Bullets in Book Bag Lead to Controversial Student Search
The Ohio Supreme Court will hear whether school employees who search students’ belongs are bound by the same Fourth Amendment requirements as police officers during next week’s oral arguments.
The Ohio Supreme Court will hear whether school employees who search students’ belongs are bound by the same Fourth Amendment requirements as police officers during next week’s oral arguments.
When school employees search students, are they bound by the same Fourth Amendment requirements as police officers, and do they face the same consequences of having evidence barred for use in a criminal trial if the search was illegal?
The Ohio Supreme Court will consider these questions when it hears oral arguments in the case of Joshua Polk, who was a student at Whetstone High School in Columbus when a school security worker found Polk’s book bag left on a school bus. The search of the bag turned up bullets and led school officials and a police officer to search Polk, who had a gun in a different bag he was carrying.
Polk was charged with possessing a deadly weapon in a school safety zone. He asked for the gun to be suppressed from the evidence in his trial. The trial court agreed the gun was discovered as a result of a search that violated the U.S. Constitution’s Fourth Amendment ban on unreasonable searches and seizure, and the judge barred its admissibility.
In the appeal to the Ohio Supreme Court, the Franklin County Prosecuting Attorney’s Office argues that the search was legal because school officials aren’t bound by the same standards as police officers when it comes to searching students. The prosecutor also maintains the exclusionary rule, which kept the gun from being used as evidence, doesn’t apply to searches by school employees.
Polk and the prosecutor have different views on how to interpret the U.S. Supreme Court’s 1985 New Jersey v. T.L.O. decision regarding searches by school officials, with Polk finding the high court said the exclusionary rule applies. The prosecutor maintains the issue was never directly addressed in the case, and, moreover, neither the U.S. nor the Ohio Supreme Court has ever addressed the issue in any case.
Case Draws National Attention
The question has drawn the attention of school officials and youth advocates nationwide. Friend-of-the-court briefs have been submitted by 25 individuals and organizations. Among the submissions is a joint brief from six of Ohio’s largest educational groups, which includes the Ohio School Boards Association and the Ohio Education Association, which banded together to support the prosecutor.

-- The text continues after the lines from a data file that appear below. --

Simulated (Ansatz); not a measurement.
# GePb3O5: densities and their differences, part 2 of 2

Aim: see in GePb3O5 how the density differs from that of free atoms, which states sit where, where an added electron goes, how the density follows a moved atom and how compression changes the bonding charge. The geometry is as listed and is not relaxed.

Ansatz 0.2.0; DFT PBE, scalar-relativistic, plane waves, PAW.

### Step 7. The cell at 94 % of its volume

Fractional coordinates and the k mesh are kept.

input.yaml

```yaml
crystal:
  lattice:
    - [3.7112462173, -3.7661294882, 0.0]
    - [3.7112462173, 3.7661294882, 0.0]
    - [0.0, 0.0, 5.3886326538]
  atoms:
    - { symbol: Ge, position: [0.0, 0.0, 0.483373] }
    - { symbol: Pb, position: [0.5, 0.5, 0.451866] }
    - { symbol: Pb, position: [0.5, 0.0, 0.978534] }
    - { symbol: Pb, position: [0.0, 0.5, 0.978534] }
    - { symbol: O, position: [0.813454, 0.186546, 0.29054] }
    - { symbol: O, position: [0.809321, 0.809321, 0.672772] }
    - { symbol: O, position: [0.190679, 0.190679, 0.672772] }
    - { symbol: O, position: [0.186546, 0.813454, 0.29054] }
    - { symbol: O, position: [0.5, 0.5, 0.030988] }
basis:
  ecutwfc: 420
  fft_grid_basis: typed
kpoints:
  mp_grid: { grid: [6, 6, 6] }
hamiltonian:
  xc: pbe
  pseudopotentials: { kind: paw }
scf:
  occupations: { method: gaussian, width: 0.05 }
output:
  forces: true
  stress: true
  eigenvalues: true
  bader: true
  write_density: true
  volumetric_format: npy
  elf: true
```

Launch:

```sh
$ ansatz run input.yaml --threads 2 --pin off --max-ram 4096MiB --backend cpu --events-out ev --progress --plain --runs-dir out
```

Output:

A joint brief siding with Polk was submitted by 15 youth law organizations operating coast to coast. The groups include the Philadelphia-based Juvenile Law Center, the Los Angeles-based Center for Juvenile Law and Policy, and Professor Barry C. Field, a University of Minnesota Law School professor who has written 10 books and more than 100 articles on juvenile justice that have been cited in more than 100 state and federal court decisions.
Oral Arguments
State v. Polk and three others will be considered on March 1, the second of two days of oral arguments. Four cases will considered on Tuesday, Feb. 28. Arguments on both days will begin at 9 a.m. at the Thomas J. Moyer Ohio Judicial Center in Columbus and will be streamed live online at sc.ohio.gov and broadcast live on The Ohio Channel.
Previews Available
Along with the brief descriptions below, the Office of Public Information today released previews of the eight cases.
Tuesday, February 28
These four cases will be heard on Tuesday:
A large energy company received Public Utilities Commission of Ohio (PUCO) permission to recover $55.5 million it spent to clean up contaminated land where former manufactured gas plants used to operate in Cincinnati. The plants started operations in the 1800s and closed more than 50 years ago. Consumer and industrial groups indicate Ohio law only allows costs associated with land that is “used or useful” in rendering utility service to be passed on to customers. The remediated plant sites have played no role in serving current customers, they contend in In re Application of Duke Energy Ohio Inc.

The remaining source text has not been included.